How to Better Unlock Untapped Potential: Harnessing the Predictive Power of Existing Data
The power of existing data
In recent years, a number of terms have become the topic of choice in everyday conversations across the globe. Whilst artificial intelligence, machine learning and data science are top of the list when it comes to data, I want to dedicate this blog to the endless pursuit of predictive power through any data sources available. Although I am all for alternative data, I find it odd that organisations are not driving the use of the data that already exists within their systems and processes.
Before we talk about existing data, let’s just go through some of the most popular alternative data sources. Alternative data here means data that is not readily available or has never been used in a specific use case, i.e., application accept/reject, collections, cross-selling, etc...

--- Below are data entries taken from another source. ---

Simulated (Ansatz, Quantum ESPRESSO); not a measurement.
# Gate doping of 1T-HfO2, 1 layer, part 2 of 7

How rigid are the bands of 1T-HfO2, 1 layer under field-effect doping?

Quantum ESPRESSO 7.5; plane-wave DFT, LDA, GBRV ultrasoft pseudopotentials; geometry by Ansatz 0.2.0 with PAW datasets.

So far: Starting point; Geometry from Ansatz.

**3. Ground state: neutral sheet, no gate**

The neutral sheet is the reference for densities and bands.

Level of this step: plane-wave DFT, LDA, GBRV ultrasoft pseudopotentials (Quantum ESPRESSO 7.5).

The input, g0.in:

Telco account and SIM data: This is, for me, the ultimate winner when it comes to alternative data. Several studies have shown that this data type is extremely predictive of risk. Examples of the predictive features not only include how much the customer charges into their pre-paid balance, but also how many calls are initiated by the customer, how many texts received… the list is endless. In segments that don’t hold credit bureau information and specifically in developing countries, where the use of wallets as a payment mechanism has exceeded that of traditional banking products, Telcos that are able to mine this data are overtaking banks in the credit granting arena. Unfortunately, not everyone is allowed access to the Telco monopoly, making it a challenge to compete in these markets.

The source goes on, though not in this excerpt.